Skaftafell National Park: Svartifoss, Vatnajokull and Skaftafellsjokur

On the drive to Skaftafell, Jamie and I and our French hitch-hikers stopped often to explore Iceland's version of "roadside attractions" — thousands of tiny rockpiles clustered on a hill with an Icelandic sign that we can only surmise reads "elf colony;" twisted steel beams from flood-rushed bridges, because these things happen when erupting volcanos suddenly melt glaciers; glaciers themselves, glistening tantalizingly in the not-so-distant distance, so that we would try to walk close enough to touch them. (They were tricky as the horizon, always staying just a few hundred feet out of reach.) 

Vatnajökull

Just off of Ring Road, before you reach the Visitor's Center for the national park (all of which was once a manor supporting three farmsteads), there's a place to park and a trail winding alongside the Vatnajokull glacier (covers 8% of Iceland and the largest in Europe). We could hear the ash-marbled ice cracking and shifting. 

At the Skafatell Visitor's Center, we said goodbye to the "little French peanuts," and Jamie and I watched a short doc about the 1996 eruption of Grimsvotn (the backstory of the damaged steel bridge), which is near the center of Vatnajokiull. A passing aircraft noticed cracks in the glacier hours before black ash shot 500 meters in the air and melt-waters raised the levels of nearby bodies of water, in some cases, 150 feet. Portions of Ring Road were completely wiped away. 

Grimsvotn erupted again in 2004, but the effects were much less dramatic.

From the Visitor's Center, we began a series of easy, rewarding hikes. First we headed along the 5.5 km loop, hitting Svartifoss, a unique waterfall tumbling over a sort of amphitheater of basalt columns. You're able to see the waterfall from above, below and in a larger context, as a hole in the surrounding hills and scrub forest, fed by a thin, snaking river. 

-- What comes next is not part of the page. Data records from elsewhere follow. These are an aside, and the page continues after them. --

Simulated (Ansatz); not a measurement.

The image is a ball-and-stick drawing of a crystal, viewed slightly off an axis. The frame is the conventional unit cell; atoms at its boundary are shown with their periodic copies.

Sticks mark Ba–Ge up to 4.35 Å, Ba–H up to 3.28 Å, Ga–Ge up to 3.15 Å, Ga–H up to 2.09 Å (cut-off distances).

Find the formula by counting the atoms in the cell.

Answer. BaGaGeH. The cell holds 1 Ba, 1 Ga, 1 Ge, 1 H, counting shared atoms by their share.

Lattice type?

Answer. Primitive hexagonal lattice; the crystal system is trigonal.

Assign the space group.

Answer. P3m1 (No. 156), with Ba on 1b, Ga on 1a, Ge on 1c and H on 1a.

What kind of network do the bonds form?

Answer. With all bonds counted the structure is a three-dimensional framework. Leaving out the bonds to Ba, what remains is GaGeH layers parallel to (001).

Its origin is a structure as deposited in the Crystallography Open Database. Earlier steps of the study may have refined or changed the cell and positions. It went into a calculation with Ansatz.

Farther along, we hit a small sod farm, built in 1912, abandoned in 1946 and maintained by the Icelandic government since 1972. There's a kitchen, living space, bedroom and barn open to the public.

Near the sod farm, there was a smaller waterfall, Mangusarfoss, and a couple of modern farmhouses that are still inhabited. We also found the remains of a small hydroelectric power plant on the River Skeioara, built in 1925 and used until 1973.  

Then we came to a vanished farmstead, Gömlutun, which was slowly relocated up the hill between 1830-50, away from the ever encroaching river (those glacial melts, remember?).

Back at the Visitor Center, we walked about a half hour across a black lava desert to get close to Skaftafellsjokur. Except for the ribboned glacier and looming mountains, the lagoon felt like a modern sculpture garden. Their were huge, sharp-edged chunks of ice floating, transparent enough to betray their internal tension and curves. 

Jamie plucked a tiny floater out of the water and we sucked a small corner of it, because we wanted the glacier to become a part of our bodies.

Skaftafell has a campground and by the time we got back from our second glacier stroll, it was around midnight (and still daylight!). But rather than camp, we purchased tokens (to save) for five minutes of a hot shower and headed back down the road to sleep in the Nupsstadur church.

Nupsstadur church interior

We layered up, curled into ourselves and froze, but it was probably warmer than a tent and anything seemed better than the car. The next morning, very early, we returned to the (yet-to-be-opened) Visitor's Center and warmed up with quick showers, before trekking farther up Ring Road towards Myvatn. 

More Iceland here...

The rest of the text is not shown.